Renting in Japan vs America: Interlude on discrimination

In my post on how renting works in America I included the following paragraph.

I should also add that exclusion by race or nationality is highly illegal, to the point where realtors are legally prohibited from even discussing the racial makeup of the neighborhood, should the renter be trying to, for example, avoid living near black people. This is very strictly enforced (at least in some states.) My mother had a good friend who worked as a realtor, who told me that the New Jersey state board of real estate (or whatever the official name is) actually sends undercover inspectors to do random checks of real estate agents and make sure they are following the discrimination guidelines. Realtors who break the rules lose their license.

I should add that despite being highly illegal this kind of discrimination is far from gone.One of my relatives emailed me the following anecdote, which I have edited to anonymize.

I didn’t want to post this in a public place, but just thought it would interest you. Somebody, can’t remember who now, asked [my partner] and I if — in selling our house — we would give preference to someone Jewish. We were amazed that anybody would ask us such a dumb question. First of all, selecting on the basis of race, religion or ethnicity would be illegal, but furthermore, it never entered our minds. So here we are in the 21st century and many people are still mired in the 1950’s — when this truly did happen on Long Island on a regular basis (and probably everywhere in the USA), and was still happening well into the 1980’s (even tho’ illegal).
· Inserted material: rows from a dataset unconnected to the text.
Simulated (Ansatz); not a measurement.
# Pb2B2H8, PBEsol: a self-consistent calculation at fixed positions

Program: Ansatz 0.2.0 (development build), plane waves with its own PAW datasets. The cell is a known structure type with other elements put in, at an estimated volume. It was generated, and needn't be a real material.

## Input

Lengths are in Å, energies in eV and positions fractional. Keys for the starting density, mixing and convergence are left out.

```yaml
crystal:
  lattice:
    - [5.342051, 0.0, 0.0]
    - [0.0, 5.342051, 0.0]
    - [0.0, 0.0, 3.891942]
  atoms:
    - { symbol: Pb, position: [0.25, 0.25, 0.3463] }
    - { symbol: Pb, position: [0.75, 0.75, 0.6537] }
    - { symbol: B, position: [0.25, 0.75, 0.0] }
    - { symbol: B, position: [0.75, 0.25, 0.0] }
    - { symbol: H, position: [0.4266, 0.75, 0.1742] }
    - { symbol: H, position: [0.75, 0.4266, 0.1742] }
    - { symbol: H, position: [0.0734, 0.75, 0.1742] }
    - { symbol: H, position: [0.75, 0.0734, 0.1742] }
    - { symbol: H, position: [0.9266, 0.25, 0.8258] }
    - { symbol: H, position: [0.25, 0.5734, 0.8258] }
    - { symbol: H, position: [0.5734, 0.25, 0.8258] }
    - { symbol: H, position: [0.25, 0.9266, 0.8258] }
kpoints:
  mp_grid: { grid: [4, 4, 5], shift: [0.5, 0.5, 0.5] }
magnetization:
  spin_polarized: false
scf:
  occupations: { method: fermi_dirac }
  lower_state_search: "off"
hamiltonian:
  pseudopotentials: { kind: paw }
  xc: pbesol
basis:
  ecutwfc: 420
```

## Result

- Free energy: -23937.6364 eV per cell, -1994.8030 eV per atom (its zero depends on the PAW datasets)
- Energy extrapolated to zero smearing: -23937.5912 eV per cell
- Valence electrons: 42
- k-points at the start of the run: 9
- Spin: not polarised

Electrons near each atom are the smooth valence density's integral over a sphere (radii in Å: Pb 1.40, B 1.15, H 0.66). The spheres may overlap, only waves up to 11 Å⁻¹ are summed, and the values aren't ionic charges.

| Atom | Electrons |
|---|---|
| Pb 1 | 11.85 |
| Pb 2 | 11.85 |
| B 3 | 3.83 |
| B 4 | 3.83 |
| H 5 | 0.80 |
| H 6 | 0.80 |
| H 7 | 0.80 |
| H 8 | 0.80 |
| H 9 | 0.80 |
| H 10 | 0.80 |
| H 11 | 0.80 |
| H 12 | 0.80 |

I grew up in Montclair, New Jersey, which while today has a moderate Jewish population, until a few decades ago reputedly had an unofficial policy of excluding Jews. Montclair has also always had a large black population, but there has certainly been a history of anti-black racial discrimination in the real-estate market. For example, a brief 1909 item in the New York Times states that “The colored residents of this town are agitating a movement to erect a hotel for negroes in Montclair. The leaders of the negroes here say that such an establishment has become a necessity.” Although I have no other information, this certainly suggests to me that the black community has having a difficult time finding permission to construct the hotel, and furthermore, the very idea of a “hotel for negroes” suggests that they were being excluded from the hotels for whites, despite New Jersey being a Northern state, allegedly free of Jim Crow type discrimination.

Accusations of real-estate related racism today, however, allege a far more subtle manner. In the case of anti-black racism, there has been criticism of such things as the gentrification of neighborhoods in the South End of town, historically where the less wealthy blacks in Montclair have lived, near the train stations whose desirability has increased following rail service upgrades.

As for antisemitism, there was the case of B’nai Keshet, the Reconstructionist (which basically means leaning more towards culture than religion) synagogue that I and my family belonged to until I gave up on religion at age 11. From a 1996 NYT article on the phenomenon of minority religious groups suffering discrimination under the guise of legitimate zoning concerns (they have many other worthy examples in addition to B’nai Keshet):

In Montclair, B’nai Keshet, a Reconstructionist Jewish congregation, ran into tremendous opposition to its plan to move into a former art school. After many contentious hearings, the township ultimately approved the plan. But then the neighbors sued, and incensed synagogue members with comments in the local press likening the group to the cultist Jim Jones, said Susan Green, a past president of the congregation.

I remember this controversy actually going on for years, with B’nai Keshet moving around to a couple of temporary locations before they finally located a building, but I must admit that having quite years earlier, I paid little attention and don’t even remember where they ended up. However, while I may have found them boring, they were about as non-cultish as a religious group can be. A lawyer quoted in the article makes an important point:

”Churches no longer carry the cachet that they once did, that they sweep away for all citizens all opposition, and that’s particularly true when it comes to smaller or less established churches — which means new immigrant groups or smaller denominations,” said Marc Stern, a lawyer with the American Jewish Congress. ”Sometimes it’s flat-out bigotry masquerading as zoning.”

While explicit discrimination in real estate is illegal in the US and there has been much success in eliminating it from the residential real estate market (although I’m sure this varies greatly by region), it persists in more subtle ways, particularly in commercial real estate involving stores or religious/cultural institutions where minority ethnic or religious groups will gather.